Summer is, by far, the grandest of the four seasons. Summer gives us wonderful fruits like sweet cherries and ripe, juicy peaches; it gives us summer vacation and a chance to lounge on sunny beaches; and, best of all, it gives us opportunities to have cookouts.
Cookouts are the ideal summer activity: it gives you a chance to get together with friends and family, soak up the sun and the breeze, and wait for a perfectly cooked dinner to be served.
If you’ve just finished college or moved into an apartment, it’s time to start furnishing your place. It may seem like a luxury, but a grill is absolutely essential for summer get-togethers.
If you live in an apartment, your choices may be somewhat slim since many property management companies aren’t crazy about gas or charcoal grills. Gas tanks can leak and explode if not installed properly, and charcoal fires can easily get out of control. So, check out a portable grill or an outdoor electric grill: you won’t get that charred crispness that we all love on grilled meat, but you’ll also avoid a major fire hazard. And that’s a little more important than perfect grill marks.
Living in a house gives you many more choices. If you’re the person who hosts a lot of summer parties, you’ll need a large grill that can handle lots of food at once. But the big question is whether you’d prefer gas or charcoal. Both types have advantages and drawbacks, depending on how often you’ll use your grill and your price range.

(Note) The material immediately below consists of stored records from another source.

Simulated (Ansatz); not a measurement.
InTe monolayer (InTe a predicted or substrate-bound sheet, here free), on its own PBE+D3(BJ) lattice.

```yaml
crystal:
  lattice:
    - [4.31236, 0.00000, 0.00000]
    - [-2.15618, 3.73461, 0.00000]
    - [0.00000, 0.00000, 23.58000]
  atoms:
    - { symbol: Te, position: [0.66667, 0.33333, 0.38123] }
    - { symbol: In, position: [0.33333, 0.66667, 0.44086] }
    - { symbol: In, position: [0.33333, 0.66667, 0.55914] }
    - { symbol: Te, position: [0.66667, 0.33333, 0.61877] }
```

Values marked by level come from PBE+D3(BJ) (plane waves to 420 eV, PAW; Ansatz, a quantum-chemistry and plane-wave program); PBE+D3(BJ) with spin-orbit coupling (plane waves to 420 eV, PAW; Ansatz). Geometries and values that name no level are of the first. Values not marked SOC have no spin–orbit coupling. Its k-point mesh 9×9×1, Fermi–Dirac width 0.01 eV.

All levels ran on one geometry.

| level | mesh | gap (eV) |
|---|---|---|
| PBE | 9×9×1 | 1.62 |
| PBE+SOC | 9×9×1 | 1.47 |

A gas (or propane) grill is great for frequent use—prepping your gas grill takes just minutes, since all you have to do is flip a switch and wait a few minutes for it to warm up. Once your grill is ready to go, your food will cook more quickly and evenly than on a charcoal grill. And temperature control isn’t a major issue with a gas grill: most have control knobs that allow you to adjust the heat easily. The tricky part is replacing and maintaining tubes and valves connecting the grill to a gas tank. You’ll want to make sure those parts are in tip-top shape, and do a complete check-up when you bring the grill out of storage for a new summer.
Charcoal grills appeal to outdoor chefs who love the sight of a fiery pit and the taste of meat grilled over briquettes. Charcoal grills are also much more affordable than gas grills, and don’t have all the fancy (and breakable) knobs and tubes of a gas grill. But you’ll need to dump and clean it regularly to keep it in top working order, and that can get messy. Charcoal grills also take much longer to heat up than gas grills, and controlling the heat is much tougher. Finally, you’ll need to stay alert when using a charcoal grill, as sparks or stray briquettes could start a fire outside of the grill’s pit.
When you choose a grill, remember that you’re making an investment: it will become part of your home, and a major part of the summer parties and gatherings you host. Choose wisely, and your grill could become one of the best things about your summer.